LARN 066 C17D2
Start the following in class:
1. In your Journal Notebook write your journal entry on sheets of three holed 8.5 inch by 11 inch ruled paper.
- In the upper right corner white space of each upward facing page, use a blue or black pen to write your hand in number within a circle followed by your name.
- To the left of the marginal line, print J66 and circle it.
For your journal entry J66, you are to construct a concept map. Please turn to page 246 in your text and, in your learning journal, construct a concept map relating the nine terms listed at the bottom of the page. Connect related terms with arrows such that the subject of each sentence explaining the relationship is at the tail of the arrow, the verb describing the relationship of the subject to the predicate is written beside the arrow, and the arrow head is touching the oval of the term which is the object or predicate nominative of the verb that you have chosen.
2. If you have not yet finished it in class, finish doing the Section Review packet for chapter 8 as a formative assessment to find out some of the things that you do and do not know, and not as a research project.
- If you did not obtain a section review packet for the chapter in class or if you have misplaced it, go to MNSD Google Drive > Student Resources > Section Reviews and print off a section review for each individual section of the chapter.
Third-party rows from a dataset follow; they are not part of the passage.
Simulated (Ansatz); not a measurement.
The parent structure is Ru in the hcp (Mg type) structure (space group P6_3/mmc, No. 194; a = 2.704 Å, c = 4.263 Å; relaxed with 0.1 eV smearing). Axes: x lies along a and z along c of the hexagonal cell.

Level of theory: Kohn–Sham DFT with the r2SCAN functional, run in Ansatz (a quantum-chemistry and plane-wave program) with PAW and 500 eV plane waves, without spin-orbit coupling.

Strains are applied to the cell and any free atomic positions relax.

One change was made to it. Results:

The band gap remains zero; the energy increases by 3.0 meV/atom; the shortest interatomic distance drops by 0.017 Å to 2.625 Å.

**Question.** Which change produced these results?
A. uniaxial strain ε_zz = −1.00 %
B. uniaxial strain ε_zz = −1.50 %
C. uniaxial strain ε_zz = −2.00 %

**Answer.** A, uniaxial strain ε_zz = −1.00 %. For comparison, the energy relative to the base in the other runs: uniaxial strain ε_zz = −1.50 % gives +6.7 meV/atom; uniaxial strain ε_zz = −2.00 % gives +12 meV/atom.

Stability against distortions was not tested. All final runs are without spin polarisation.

- The section review packet for each chapter contains a separate section review document for each section of the chapter. So for example, a chapter with four sections would have four separate section review documents that need to be printed off. Each section review question document is identified by a name whose last two digits or last three digits represent the chapter number followed by the section number of that particular section.
- For each question or problem challenge, either answer the question to the best of your ability using one or more full sentences, or answer the problem to the best of your ability by recording any numbers and units together with the mathematical operations performed in symbolic terms, along with the solution to the problem which should be circled.
- This is an important assignment. Be sure to finish this packet in its entirety.
- After doing the section review packet, but before you demonstrate your understanding on our class’ chapter test, you will check all your responses using green ink check marks √ for each correct response, and by lining out (striking trough) and inserting improved text in green ink when you think the suggested response expresses your present understanding in a better way. Then, when you know what you didn’t understand, you will be able to study more efficiently by studying that which you have corrected in green ink.
Recommended for those who have time left in their 45 minute study period, but not required of all:
1. Different classes are in different places in doing the laboratory activity in which you are to build and examine three dimensional models of covalent molecules. If you have fallen behind the place where your teacher expects you to be, you need to catch up by constructing each framework model for lab activity U05-5 (A28LA), showing it to your teacher for feedback, and fixing anything up on your formulas and observations sheet that was suggested. If you missed class or have not yet completed columns 3, 4, and 5 on both sides of your laboratory Results page, you may need to attend help class so that you can show each of your models and your laboratory Results page to your teacher and in that way have your understanding of each model checked.
In Column 5, the third column from the right:
- Construct the dash/dot formula for each molecuIe from the Lewis Dot Formula that you constructed in Column 4.
- Record the electronegativity of each different element present in the molecule near the symbol for the element.
- Write the arithmetic for the difference in electronegativities once for each different pair of bonded atoms
- Record the name given to the shape of the arrangement of atoms around each central atom in the molecule.